Problem Description
Given an integer n, count the number of valid permutations of numbers from 1 to n such that every prime number in the permutation occupies an index that is also a prime number (using 1-indexing). The result should be returned modulo 10^9 + 7.
Key Insights
- Only the positions that are prime numbers matter; prime numbers must be placed at these prime indices.
- First, count the number of prime numbers between 1 and n (denote it as prime_count). The non-prime count is then (n - prime_count).
- The valid arrangements are the product of factorial(prime_count) and factorial(n - prime_count) because:
- The prime_count primes can be arranged among prime indices in factorial(prime_count) ways.
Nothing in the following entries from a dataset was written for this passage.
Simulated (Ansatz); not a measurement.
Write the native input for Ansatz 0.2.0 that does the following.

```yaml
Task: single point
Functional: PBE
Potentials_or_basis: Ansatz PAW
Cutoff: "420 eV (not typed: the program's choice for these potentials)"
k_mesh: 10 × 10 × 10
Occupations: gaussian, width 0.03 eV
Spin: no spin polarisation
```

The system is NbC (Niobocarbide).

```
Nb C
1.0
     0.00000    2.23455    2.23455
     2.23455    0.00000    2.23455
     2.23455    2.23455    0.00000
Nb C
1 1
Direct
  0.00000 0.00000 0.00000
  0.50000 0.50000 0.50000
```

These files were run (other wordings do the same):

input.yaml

- The remaining (n - prime_count) non-primes can be arranged in the remaining positions in factorial(n - prime_count) ways.
- Use modulo arithmetic at every multiplication step to handle large numbers.
Space and Time Complexity
Time Complexity: O(n * sqrt(n)) or O(n log log n) if optimized with a Sieve of Eratosthenes (n is at most 100). Space Complexity: O(n) for storing prime flags if using the sieve.
Solution
We first compute how many numbers in the range [1, n] are prime. For n up to 100, a simple check or a small sieve is efficient enough. Once the number of primes (prime_count) is determined, the valid arrangement count is simply factorial(prime_count) multiplied by factorial(n - prime_count) taken modulo 10^9 + 7.
We maintain a loop to compute factorial values while taking modulus. The problem is then reduced to arithmetic and simple combinatorial factorial computation.